First Rule of Writing the Emmy-Nominated Song ‘Harper and Will Go West’: Don’t Be Too Funny

TheWrap magazine: But that doesn’t mean Kristen Wiig and her fellow songwriters couldn’t rhyme go west with brand-new breasts

Will & Harper
"Will & Harper" (Credit: Netflix)

Many of the songs nominated in the Outstanding Original Music and Lyrics Emmy category occupy key spots in their programs, and “Agatha All Along”’s “The Ballad of the Witches’ Road” appears in eight different versions over the course of its season. But no other contender gets quite the buildup of “Harper and Will Go West,” the sprightly and touching ditty plays at the end of the documentary “Will & Harper.”

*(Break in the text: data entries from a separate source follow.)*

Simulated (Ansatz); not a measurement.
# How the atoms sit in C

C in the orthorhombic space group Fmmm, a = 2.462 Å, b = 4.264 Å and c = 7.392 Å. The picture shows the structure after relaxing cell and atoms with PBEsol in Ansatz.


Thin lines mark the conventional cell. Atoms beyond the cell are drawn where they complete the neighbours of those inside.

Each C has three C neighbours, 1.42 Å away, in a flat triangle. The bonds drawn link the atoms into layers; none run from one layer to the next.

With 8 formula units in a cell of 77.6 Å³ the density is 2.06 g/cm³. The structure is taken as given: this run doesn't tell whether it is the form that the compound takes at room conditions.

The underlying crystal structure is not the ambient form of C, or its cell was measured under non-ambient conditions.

The film charts a cross-country trek made by Will Ferrell and his close friend Harper Steele, a former “Saturday Night Live” head writer who recently came out as a trans woman. Early in their journey, they phone their “SNL” pal Kristen Wiig and ask her to write them a theme song that’s a little folky, slightly jazzy, uptempo but not too up, sort of twangy, kind of country and will make you cry.

Their repeated but futile attempts to get back in touch with Wiig to check on her progress become a running theme throughout the movie, until the song pops up during the credits and pretty much checks all those boxes.

“The actual conversation was longer (than what you see in the film),” Wiig said. “They originally listed every type of music that you could possibly imagine. We had talked about making that version, but it would’ve been a crazy song that made everyone anxious.”

Will & Harper
Sean Douglas, Kristen Wiig and Josh Greenbaum (Photo by Cindy Ord/WireImage)

Instead, Wiig and composer/producer Sean Douglas sat down with “Will & Harper”director Josh Greenbaum to fashion the song in Douglas’ home studio.

“We started by talking about what it was going to be like, what themes, what styles we were going to use,” Wiig said. “I was extremely moved by the movie because Harper is an old friend, so it was a very emotional thing for me. And we didn’t want the song to just be a joke, but we wanted it to have some lightness, some humor.”

While he was editing the movie, Greenbaum said he struggled to find the right tone: “If I let things become too comedic, the film would not do justice to the pathos and emotion of the story. But if I stripped the film of all things comedic, I’d be incredibly disingenuous to the very funny people that Will and Harper are.”

In the studio, the songwriters reached for that same balance. “The biggest challenge was to make sure we were walking the line of celebrating the movie and the real emotional journey that they go on together, but also wanting to be funny,” Douglas said. “I was probably overly eager because Josh is so funny and Kristen’s famously funny. I was like, ‘What if we said this? What if we said that?’ And then you’re like, what are we really talking about here? You have to make sure the core of it stays true.”

Douglas started throwing out melodic ideas on the piano, and the song’s opening lines — “Harper and Will go west/Just a couple old friends and a couple brand-new breasts” — came quickly. (Douglas and Wiig are credited with writing the music, and all three with writing the lyrics.)

“We had a certain groove going and the first couple of lines, and then we were off and running,” Douglas said. “Everyone was kind of passing the ball back and forth, and we had a song by the end of the day.”

The movie and song, by the way, underwent an awards transition. “Will & Harper” received enough of a theatrical release to qualify for the Oscars last year, but not enough to lose its Emmy eligibility. Last December, the movie made the 15-film shortlist in the Oscars’ Best Documentary Feature category, and “Harper and Will Go West” did the same in the Best Original Song category.  

An Oscar nomination in either category would have stripped the film of Emmy eligibility – but because it wasn’t nominated, it lived to resurface at the Emmys several months later.